Improved Transparency and Competition Between TPIs
Transparency requirements and reductions in indirect funding models for brokers and TPIs should make it easier for consumers to assess the value of the service they receive. This should allow charities and small businesses to make informed decisions on their choice of TPI. We expect this to create a level of normalisation in the fees charged by TPIs for comparable services, eliminating the excessively high fees charged by some brokers in the current market.
Improved TPI procurement delivers better value Energy Contracts
The best TPIs already seek a wide range of quotations from the market, using the leverage of competition to get the best prices for the contract types and suppliers that best meets their customer’s needs. Clear principles and rules, combined with robust regulator enforcement should help to make this the norm for all consumers. With responsibilities for broker behaviour lifted from suppliers, market access and price competition should improve, helping to bear down on non-domestic energy prices and give all TPI customers more confidence they’re getting the best deal.

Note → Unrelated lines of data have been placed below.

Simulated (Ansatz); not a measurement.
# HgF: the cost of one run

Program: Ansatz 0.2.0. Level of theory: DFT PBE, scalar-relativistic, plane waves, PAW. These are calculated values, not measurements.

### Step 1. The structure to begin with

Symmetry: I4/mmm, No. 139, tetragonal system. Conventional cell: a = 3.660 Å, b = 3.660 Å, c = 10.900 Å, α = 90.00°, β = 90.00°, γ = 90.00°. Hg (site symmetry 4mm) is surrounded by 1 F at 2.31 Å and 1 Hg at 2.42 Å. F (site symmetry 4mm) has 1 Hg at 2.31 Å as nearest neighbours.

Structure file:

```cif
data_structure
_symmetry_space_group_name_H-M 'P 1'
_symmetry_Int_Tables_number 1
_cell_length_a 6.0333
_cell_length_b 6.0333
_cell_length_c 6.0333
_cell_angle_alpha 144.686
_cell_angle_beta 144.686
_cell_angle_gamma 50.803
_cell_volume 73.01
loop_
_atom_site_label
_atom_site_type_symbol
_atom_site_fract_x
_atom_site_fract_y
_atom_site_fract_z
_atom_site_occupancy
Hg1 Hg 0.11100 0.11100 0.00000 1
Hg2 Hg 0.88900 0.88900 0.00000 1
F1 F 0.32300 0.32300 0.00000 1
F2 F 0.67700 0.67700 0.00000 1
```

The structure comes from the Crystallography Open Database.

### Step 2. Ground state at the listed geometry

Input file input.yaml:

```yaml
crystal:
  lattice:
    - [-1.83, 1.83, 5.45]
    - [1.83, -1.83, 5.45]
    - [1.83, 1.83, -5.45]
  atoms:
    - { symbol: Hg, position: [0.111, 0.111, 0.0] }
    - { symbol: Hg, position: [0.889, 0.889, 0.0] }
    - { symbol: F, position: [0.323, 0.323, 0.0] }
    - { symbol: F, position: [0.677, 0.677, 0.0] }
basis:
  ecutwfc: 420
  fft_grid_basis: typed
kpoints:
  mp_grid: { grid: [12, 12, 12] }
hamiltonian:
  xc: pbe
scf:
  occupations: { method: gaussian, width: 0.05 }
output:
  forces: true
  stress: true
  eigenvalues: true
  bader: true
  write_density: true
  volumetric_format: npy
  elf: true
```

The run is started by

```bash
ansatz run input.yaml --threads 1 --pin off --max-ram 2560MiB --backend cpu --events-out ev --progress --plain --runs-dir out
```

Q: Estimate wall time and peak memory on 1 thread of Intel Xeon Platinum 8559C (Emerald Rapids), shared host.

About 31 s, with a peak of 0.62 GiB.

Oversight and regulation will also stamp out the worst behaviours reported in the current market, where brokers conduct biased or deceptively engineered procurements favouring specific suppliers. Regulation will provide clear rules against these behaviours, access to redress for consumers where there are isolated incidents, and regulatory enforcement to heavily penalise any systemic bad practice, from TPIs and energy suppliers. The government believes this will enable innovation and competition in the market overall.
Improved Customer Service and Complaints Handling
Regulation is intended to bring a step change in the professionalism in the market and customer service experiences. There are already many energy brokers who put the customer experience at the heart of their work, keep their customers well informed throughout the process, and ensure that their customers fully understand everything they need to know about their contract before they sign.
Regulation will improve the delivery of consumer protections across the market by making this the required standard for entry. Regulation, redress and enforcement should end the race to the bottom driven by high pressure sales techniques and punish TPIs who attempt to persist with cavalier attitudes to their duties and obligations.
No regulatory framework or market operates with a total absence of customer complaints, but through our proposals we expect to see a better consumer experience overall, including when things go wrong. TPIs will be expected to respond to complaints professionally and to signpost consumers to the appointed ADR service (if that consumer is eligible).
Engagement with Market Transformation
Consumers will benefit from system transformation.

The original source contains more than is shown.